[TYPES] decidability/confluence of beta-eta convertibility in Church-style STLC
Derek Dreyer
dreyer at mpi-sws.org
Fri Aug 10 10:31:54 EDT 2012
Just to clarify, since several people e-mailed me and were confused
about my confluence counterexample:
The classic argument for showing decidability of convertibility
depends on a combination of Church-Rosser (confluence) and
normalization. For the confluence part, the common approach I'm
familiar with involves proving
(a) If M ->* P and M ->* Q, then there exists T s.t. P ->* T and Q ->* T.
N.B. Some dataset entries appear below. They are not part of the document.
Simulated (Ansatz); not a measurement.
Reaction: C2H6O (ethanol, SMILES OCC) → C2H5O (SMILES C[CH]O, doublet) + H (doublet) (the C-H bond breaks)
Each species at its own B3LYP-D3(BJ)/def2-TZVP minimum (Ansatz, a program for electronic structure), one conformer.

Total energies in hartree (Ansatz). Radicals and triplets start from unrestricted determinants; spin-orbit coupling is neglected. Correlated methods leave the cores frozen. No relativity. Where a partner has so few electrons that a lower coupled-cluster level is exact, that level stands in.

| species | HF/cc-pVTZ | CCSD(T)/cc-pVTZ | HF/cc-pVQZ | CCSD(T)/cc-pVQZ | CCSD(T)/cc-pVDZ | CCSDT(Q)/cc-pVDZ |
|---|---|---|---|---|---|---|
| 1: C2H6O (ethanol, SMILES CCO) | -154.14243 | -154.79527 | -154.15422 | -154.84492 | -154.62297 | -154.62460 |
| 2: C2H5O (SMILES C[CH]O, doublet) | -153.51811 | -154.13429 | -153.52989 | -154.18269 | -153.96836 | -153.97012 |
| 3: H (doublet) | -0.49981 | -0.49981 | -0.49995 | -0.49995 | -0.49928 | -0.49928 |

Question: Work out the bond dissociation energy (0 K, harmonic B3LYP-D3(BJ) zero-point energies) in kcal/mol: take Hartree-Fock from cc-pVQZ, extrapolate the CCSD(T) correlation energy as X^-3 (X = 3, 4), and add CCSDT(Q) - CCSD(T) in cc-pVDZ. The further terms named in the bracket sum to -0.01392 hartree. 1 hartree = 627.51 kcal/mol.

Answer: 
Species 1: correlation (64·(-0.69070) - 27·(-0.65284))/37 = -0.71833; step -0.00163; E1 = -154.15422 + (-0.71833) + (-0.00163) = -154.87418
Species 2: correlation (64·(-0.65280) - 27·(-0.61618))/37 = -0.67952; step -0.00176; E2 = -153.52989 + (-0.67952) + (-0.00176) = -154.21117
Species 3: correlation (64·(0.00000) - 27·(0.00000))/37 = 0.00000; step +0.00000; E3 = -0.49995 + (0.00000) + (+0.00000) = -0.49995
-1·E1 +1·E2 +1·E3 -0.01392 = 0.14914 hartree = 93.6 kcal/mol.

(b) If P ~ Q, then there exists T s.t. P ->* T and Q ->* T.
Part (b) follows by applying (a) to the "peaks" in the
reduction/expansion sequence converting P to Q (and then completing
the remaining diamonds till you arrive at T). See for instance
Theorem 1B5 and Figure 1B5b on pages 5-6 of Hindley's "Basic Simple
Type Theory" book. And part (b) is the one that's really important
for showing decidability of ~.
The problem in the setting I described (i.e. Church-style, with
beta-eta reduction) is that, even if P and Q are required to be
well-typed (at the same type), the definition of convertibility
permits the intermediate terms in the reduction/expansion sequence
between P and Q (and, in particular, the "peaks" M) to be ill-typed.
However, for ill-typed terms M, part (a) of the confluence property
does not hold when -> includes eta-reduction.
In particular, take the example I gave, with M = \x:A.(\y:B.y)x, P =
\x:A.x, Q = \y:B.y, and A distinct from B. M, which is ill-typed,
reduces to both P and Q, but they are distinct normal forms. I should
say, I got this specific example from Garrel Pottinger in the 1989
Types list thread:
http://www.seas.upenn.edu/~sweirich/types/archive/1989/msg00014.html
Now, for well-typed M, confluence *does* hold (see Theorem 5B8 on page
70 of Hindley). So, if we instead define beta-eta convertibility to
require all terms M in the sequence connecting P and Q to be
well-typed, then the proof would work fine (I believe).
But I want to know if it is also provable without that requirement,
i.e. relying on the usual definition of beta-eta convertibility, which
says nothing about well-typedness even when it is defined on
Church-style explicitly-typed terms.
FWIW, Hindley follows Theorem 5B8 with a Warning: "No attempt is made
here to define a convertibility relation =beta or =beta/eta on typed
terms by expansions and contractions of redexes. First, we shall not
need one. Second, since the typed terms in this chapter correspond
exactly to TA\tau-deductions [Curry-style], any attempt to define such
a typed equality would meet the same type-variation problems as were
discussed for TA_\tau in 2C. In fact, beta-expanding a typed term may
lead to an expression which is no longer a typed term (cf. 2C2.2-6)."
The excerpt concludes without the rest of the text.